The Centre has sought to bridge the rift among the trustees, but the discord within Tata Trusts is unlikely to abate anytime soon

- By M.G. ARUN

THE TRUST DEFICIT

THE MOOD WAS SOMBRE AT THE BOARD MEETING OF TATA TRUSTS ON OCTOBER 10.

Just three days earlier, a few key trustees, including chairman Noel Tata, had been summoned to New Delhi—along with Tata Group chairman N. Chandrasekaran—for a meeting with Union home minister Amit Shah and finance minister Nirmala Sitharaman. It was dispute resolution time—at least, a visible attempt had to be made, so as to calm the waters.

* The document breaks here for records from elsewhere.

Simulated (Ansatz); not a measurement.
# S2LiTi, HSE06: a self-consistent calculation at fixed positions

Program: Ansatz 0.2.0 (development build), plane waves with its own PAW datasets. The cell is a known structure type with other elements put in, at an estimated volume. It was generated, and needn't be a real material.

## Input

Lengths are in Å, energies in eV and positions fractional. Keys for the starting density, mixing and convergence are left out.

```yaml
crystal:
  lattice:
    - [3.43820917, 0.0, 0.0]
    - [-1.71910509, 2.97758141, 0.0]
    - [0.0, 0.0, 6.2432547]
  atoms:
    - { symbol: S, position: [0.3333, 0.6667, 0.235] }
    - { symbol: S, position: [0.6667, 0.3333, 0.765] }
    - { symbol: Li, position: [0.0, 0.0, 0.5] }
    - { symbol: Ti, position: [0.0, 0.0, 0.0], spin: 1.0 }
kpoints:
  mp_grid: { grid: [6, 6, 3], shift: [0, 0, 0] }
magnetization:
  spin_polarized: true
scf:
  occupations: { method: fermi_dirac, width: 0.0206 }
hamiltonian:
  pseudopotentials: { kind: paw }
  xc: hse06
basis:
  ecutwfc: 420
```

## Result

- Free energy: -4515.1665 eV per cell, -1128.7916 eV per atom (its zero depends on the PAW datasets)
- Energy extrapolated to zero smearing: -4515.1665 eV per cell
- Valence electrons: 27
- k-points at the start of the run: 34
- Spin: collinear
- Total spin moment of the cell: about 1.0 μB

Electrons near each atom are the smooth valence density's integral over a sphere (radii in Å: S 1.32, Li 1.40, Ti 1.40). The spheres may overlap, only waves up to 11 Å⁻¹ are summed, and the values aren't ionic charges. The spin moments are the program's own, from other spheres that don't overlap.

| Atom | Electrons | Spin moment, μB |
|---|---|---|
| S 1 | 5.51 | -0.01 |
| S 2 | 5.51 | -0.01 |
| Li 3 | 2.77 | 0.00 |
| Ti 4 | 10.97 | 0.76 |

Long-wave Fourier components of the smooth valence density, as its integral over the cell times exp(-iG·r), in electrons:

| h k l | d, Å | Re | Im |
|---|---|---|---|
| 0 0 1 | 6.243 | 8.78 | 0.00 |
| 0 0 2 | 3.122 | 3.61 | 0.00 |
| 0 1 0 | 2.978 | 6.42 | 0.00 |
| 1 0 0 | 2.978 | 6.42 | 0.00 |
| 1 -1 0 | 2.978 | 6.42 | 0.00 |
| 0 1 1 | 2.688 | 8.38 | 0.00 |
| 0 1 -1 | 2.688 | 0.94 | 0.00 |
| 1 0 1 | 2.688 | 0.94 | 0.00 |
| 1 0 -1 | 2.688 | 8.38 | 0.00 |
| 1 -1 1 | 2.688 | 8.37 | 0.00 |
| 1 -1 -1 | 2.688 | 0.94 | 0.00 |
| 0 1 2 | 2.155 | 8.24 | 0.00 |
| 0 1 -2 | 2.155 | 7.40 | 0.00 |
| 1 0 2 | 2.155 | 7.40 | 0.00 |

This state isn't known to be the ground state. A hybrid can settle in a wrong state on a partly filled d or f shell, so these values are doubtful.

Tata Trusts is the philanthropic arm of the Rs 16 lakh crore Tata Group, embodying a century-old legacy. But it also has a key oversight role in corporate governance by virtue of controlling 66 per cent of Tata Sons, the group's holding company. And of late, there had been widening differences among the members of Tata Trusts—over board appointments in Tata Sons, as also its proposed listing. The discord, spilling from the boardroom into the public domain, risked paralysing decision-making across the 157-year-old salt-to-software conglomerate and unnerving investors at home and abroad. Already, the 29 listed Tata companies had lost Rs 6.6 lakh crore in market capitalisation this year, partly due to the US curbs on H1B visas that hit shares of flagship Tata Consultancy Services (TCS) particularly hard. The October 10 board meeting was far quieter than anticipated, following the Centre's directive to resolve internal disputes amicably and behind closed doors. In a notable departure from routine, the venue shifted from the Trusts' Cuffe Parade headquarters to the Taj Mahal Hotel in Colaba—seen as an effort to escape unnecessary media attention.